I am home now and I have unpacked some of my thoughts.

Some of you may know that I am in the process of getting my pilot's license and this may be cheesy to some, but I am noticing a lot of parallels and analogies between the business world, as my limited experience can describe, and flight. The size of an airplane is like the size of our businesses.

Knowledge- There is a tremendous difference in the amount of knowledge and experience required to be built up before you can fly a big jet... Some might say "I don't have the experience or knowledge required to start a business like that", but just like flight, you can learn. All the studying in the world, all the flying of Cessnas, is never going to prepare you to sit behind the controls of a jet. Pilots have to FLY a jet to learn a jet.

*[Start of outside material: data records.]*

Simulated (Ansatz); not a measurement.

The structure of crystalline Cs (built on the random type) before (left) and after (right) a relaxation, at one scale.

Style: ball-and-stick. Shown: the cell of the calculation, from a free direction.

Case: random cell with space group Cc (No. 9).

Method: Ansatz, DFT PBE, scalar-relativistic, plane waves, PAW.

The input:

No one was born with the ability to fly a jet. Likewise no one was born with the ability to fly a Cessna either... The same goes for business. Folks will bitch about thinking big. "Oh, I'll just "do" ecommerce for now until I build up some capital or experience" It is a bullshit excuse. So you don't have the ability to set out to solve a legitimate problem, but you somehow have the ability to "revoloutionize" the cell phone case market with new color? No. Once again it comes back to becoming the expert. You must DO. You must ACT. There is NO ONE that will hold your hand and teach you how to start a seriously impactful business. Guess what... Thats OK! In fact it is real entrepreneurship. Following a step by step guide isn't. You'll F*cking crash.

Take off- Quite simply put, the larger the plane, the more runway it normally needs to take off. While a tiny lightweight backcountry airplane can take off with almost no rollout, the large jets need thousands of feet to safely take off. This parallels with business because the larger the problem you are solving, the bigger the company it is anticipated to be, the longer it is going to take before it can transfer it's weight from the wheels to the wings.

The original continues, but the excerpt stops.